Author photo

By Dr. Craig Luther
contributing writer 

Doug McHenry – U.S. Air Force B-52 Bomber Crew Chief in Vietnam War

 

March 27, 2021

Photo provided

Doug, far left, stands with his class of students in front of a B-58.

This is the 10th article in a continuing series about local military veterans and their service to our great country.

Once again, we begin at the beginning: Doug McHenry was born in Chicago on October 5, 1947, at about noon. His mother liked to tease him that she missed Sunday dinner because of his birth! Doug was an only child. While the family lived in Gary, Indiana until 1960, Doug's father worked in construction in Chicago, helping to build tall commercial buildings and churches. As Doug recalled, "my father would put the lathe up on the walls or columns and create window openings for churches. He loved his work. He was an artist of sorts." In fact, building and construction go back for generations in Doug's family: "Most of us were tradesmen or craftsmen."
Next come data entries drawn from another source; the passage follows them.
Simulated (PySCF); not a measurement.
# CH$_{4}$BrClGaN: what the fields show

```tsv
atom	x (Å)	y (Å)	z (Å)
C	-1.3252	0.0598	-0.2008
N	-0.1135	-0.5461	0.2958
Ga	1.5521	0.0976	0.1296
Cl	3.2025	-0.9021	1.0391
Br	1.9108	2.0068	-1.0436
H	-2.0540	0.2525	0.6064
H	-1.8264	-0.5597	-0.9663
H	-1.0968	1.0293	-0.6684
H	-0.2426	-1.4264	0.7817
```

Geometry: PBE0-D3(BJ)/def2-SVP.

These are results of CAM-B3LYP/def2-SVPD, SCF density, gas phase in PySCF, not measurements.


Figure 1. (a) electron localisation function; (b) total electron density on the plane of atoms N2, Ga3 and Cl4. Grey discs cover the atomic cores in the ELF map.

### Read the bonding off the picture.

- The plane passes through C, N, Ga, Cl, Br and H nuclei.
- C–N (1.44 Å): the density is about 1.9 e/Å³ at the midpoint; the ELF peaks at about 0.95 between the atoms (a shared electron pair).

Yet by early 1960, construction work had temporarily dried up in the "Windy City," so in April of that year the family headed for San Diego, California, so Mr. McHenry could find construction work. Doug's dad came out to San Diego first to look for housing and secure a job; his wife and son followed on the train from Chicago.


Doug, now a young teenager, had developed a passion for cars and hot rods, so he was thrilled to move to California, "the capitol of hot rodding."

"When the train pulled into San Bernadino, I thought I had died and gone to heaven. Parked across the street from the train switch yard was a 1951 or 1952 customized Chevy! But in the eighth grade my English teacher told me and a friend we'd never amount to anything because of our love of cars and hot rods!" Little did she know!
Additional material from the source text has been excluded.